Legalized Discrimination

Legalized discrimination exists in the forms of:

  • Federal and state laws and amendments that prevent same sex couples from marrying, allows employers to fire or not hire people simply because they are lesbian, gay, bisexual or transgender (LGBT) and others that limit other freedoms that straight people take for granted
  • Private organizations and clubs, such as religious groups and the Boy Scouts of America, which have the legal right to exclude LGBT from membership and employment.

Legalized discrimination not only limits the rights of LGBT people, but it also dehumanizes and stigmatizes an entire class of citizens. It increases the chances of violence to them and hurts family relationships. Even the perception of not being straight or being the friend of an LGBT person has exposed people to harassment and violence.

Parents, Families and Friends of Lesbians and Gays (PFLAG) has and will continue to work to change legislation national and locally to end this discrimination. At this time, marriage and civil unions are legal in several states and domestic partnerships are allowed in some others. A Federal Hate Crimes Law was passed, and PFLAG continues to work for an end to job discrimination via the Employment Non Discrimination Act (ENDA). As bills are introduced in Congress, PFLAG will continue to lobby for the ones that will help to end discrimination in all of its forms.

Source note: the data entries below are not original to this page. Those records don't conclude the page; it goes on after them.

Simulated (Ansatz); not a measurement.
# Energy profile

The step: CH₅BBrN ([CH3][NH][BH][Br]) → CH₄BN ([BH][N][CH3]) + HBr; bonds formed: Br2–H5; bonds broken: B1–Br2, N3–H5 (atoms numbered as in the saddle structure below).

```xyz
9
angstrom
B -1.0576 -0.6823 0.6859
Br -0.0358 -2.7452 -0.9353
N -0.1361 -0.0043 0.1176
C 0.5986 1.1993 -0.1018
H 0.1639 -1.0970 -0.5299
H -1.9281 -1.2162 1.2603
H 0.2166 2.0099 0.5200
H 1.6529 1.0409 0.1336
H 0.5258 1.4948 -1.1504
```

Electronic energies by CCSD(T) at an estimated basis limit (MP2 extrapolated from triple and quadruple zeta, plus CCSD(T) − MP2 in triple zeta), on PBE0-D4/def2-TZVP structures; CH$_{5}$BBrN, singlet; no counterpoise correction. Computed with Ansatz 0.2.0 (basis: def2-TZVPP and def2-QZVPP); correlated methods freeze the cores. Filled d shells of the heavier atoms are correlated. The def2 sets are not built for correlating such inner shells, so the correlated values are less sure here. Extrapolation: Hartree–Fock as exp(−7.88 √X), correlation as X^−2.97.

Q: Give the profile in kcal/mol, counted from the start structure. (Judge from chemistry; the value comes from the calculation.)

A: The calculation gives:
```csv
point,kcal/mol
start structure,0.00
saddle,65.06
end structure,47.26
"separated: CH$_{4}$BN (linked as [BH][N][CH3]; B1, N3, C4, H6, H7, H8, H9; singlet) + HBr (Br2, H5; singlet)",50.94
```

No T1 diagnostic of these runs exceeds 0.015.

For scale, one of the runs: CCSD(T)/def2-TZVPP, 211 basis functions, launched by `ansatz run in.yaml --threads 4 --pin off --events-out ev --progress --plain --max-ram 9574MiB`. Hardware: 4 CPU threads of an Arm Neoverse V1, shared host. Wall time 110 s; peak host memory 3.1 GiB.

Individual PFLAG members work against legalized discrimination in many ways such as:

  • Lobbying their state representatives
  • Writing letters to the editor and to their elected officials
  • Speaking to local organizations
  • Talking to their friends, family and acquaintances whenever possible about these issues

PFLAG is determined to end abusive policies and practices. We seek a just world in which all people receive understanding and equal acceptance and protection.